I DON'T WISH TO LOSE YOU BUT THE DECISION IS NOT WITH ME.....

SOPHIE

Saturday, July 14, 2012

Distance

Long Distant Relationships. People say

-You’ve never even met them.
-They could be cheating on you right now.
-How can you love someone that you only see on tokbox or tinychat.
-You’re not really sleeping with them, you’re sleeping on the phone with them.
-“You’ll find someone better in your distance.”

Well I think it’s cute if people can maintain a distant relationship without giving up cause people say, “they’re cheating on you.” Thats how you know it’s a real relationship, especially cause theres so much trust. To be honest, you don’t even have to see someone to love someone. If someone can make you laugh and feel butterflies through a camera, then it’s real love because that means that even through camera, phone, or i.ms, they could still love each other through all of that.


Silent Cry

hey people... how r u guys doing?? I'm doing fine right now.. I'm going to change a new working place start tomorrow morning and I hope I can be easy with it.. so today is a post about like this :

Missing someone is the toughest task

Truthfully, I really felt some kind of insecure when people who used to be so close to me leave me so far ...it's just like they will leave me forever . So sad and tears me apart. I don't care whether it's my friend or family or any of my loves one ,I just can't accept that they being so far. I wasn't being clingy or depending just my life is more colorful with them around. More happier and cheerful with them . They let me be myself when I'm with them ,that's makes me so comfortable to be with them than others.

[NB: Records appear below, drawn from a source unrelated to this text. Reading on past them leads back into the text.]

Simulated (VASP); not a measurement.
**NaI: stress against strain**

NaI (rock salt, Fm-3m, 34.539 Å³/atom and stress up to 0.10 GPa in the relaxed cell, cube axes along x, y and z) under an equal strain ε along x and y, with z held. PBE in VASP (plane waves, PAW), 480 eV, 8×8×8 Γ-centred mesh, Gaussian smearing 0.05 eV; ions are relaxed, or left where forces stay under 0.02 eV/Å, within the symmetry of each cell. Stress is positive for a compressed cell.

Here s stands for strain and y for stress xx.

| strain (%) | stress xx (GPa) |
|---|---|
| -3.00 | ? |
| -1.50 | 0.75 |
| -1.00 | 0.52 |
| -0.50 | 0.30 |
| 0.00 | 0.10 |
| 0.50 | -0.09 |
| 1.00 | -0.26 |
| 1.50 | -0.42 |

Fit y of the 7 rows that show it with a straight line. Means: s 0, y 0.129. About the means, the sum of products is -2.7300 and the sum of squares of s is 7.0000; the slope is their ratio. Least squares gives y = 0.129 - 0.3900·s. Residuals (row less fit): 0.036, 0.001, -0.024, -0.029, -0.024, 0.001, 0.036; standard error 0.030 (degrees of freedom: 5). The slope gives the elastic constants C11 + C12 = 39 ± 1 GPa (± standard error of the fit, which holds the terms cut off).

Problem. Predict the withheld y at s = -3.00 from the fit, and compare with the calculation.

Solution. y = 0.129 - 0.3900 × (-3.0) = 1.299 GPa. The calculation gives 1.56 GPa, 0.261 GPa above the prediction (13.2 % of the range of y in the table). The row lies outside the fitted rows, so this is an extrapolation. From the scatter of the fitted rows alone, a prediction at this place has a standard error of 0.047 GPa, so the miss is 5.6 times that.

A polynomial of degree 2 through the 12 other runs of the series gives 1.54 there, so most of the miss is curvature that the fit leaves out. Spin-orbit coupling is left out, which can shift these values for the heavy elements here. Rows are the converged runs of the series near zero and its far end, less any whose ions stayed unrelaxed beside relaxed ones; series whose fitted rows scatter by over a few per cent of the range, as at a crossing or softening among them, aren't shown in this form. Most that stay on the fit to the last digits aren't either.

Hubby, I missed u so much ! It had been one whole week since u departed last Saturday, I guess it's around this time on last Saturday. To be truth I don't know when I have been so weak that I almost cry few times in this whole week... even I told myself "NO ,you shouldn't be crying " ...but tear still falls ~
Yesterday , I told him some of the stories and problem I faced and he listened carefully. I miss his humour ~ Bie always make me laugh and keeps me happy. Maybe because of that I feel like missing something when  he wasn't around and or he is busy . LONELY .Even I did buried myself with lots of work but when I stopped , I just can't not to think of him . There is time I wanted to text him and ask about his condition but I could barely send the text... so afraid that I annoyed him .Well, maybe I will be used to this situation soon .
Just like what he told me yesterday " I could always keep u company if u are just beside me but in fact u are not.. It's hard to keep u company by texting when I'm doing other things"
Yes , He was right . People needs their time for their own and can't always be for us . That's the lesson I learned from the past but just get the meaning these few days.

Monday, July 9, 2012

Holding on ~

It's Monday today and it pass real slow. Gosh ! time oh time could you tick faster ?? That was my only thought since morning . Working and working ,don't I have other thing to do. I did but now I got to save some money for further study soon :) excited thinking of further study on December hihi !! Sophie keep holding on ,fight till the end . You can do it ! Gampate .... * i wish i really could ,only if he is here with me ~ sigh*

However he shared a lot of stuff about the Politeknik with me ..He undergoing Orientation week , all newbies were present .He told me there was about 1000 + newbies .[ "omg! thats quite lots of people" jakun btol laa budak ni mcm x penah tngk manusia je...haha .] I din't show my jakun to him ,only here . Well, then after he return to his house ,he do laundry and ironing clothes  . Aww~ guys do laundry ,hardly seen but my one did . jealous?? He is way better than other who depends on mama and bibik ... sikit2 "Bik, tlong basuhkn baju " "Bik, ini ...Bik tolong itu..." if not "Mama , ni , mama tu !!"  . During further study ? No way, everything must be done our self . Luckily he was trained . So I don't worry much on daily chores but his daily meal . He got to eat out everyday because no one to cook for him... sendiri plak malas masak . GERAM !! Care for your health plezzz ~ kecian tengok my hubby makan luar tiap2 hary... nnty I masakkn ea bile I pegy sane . ( thats my promise to him )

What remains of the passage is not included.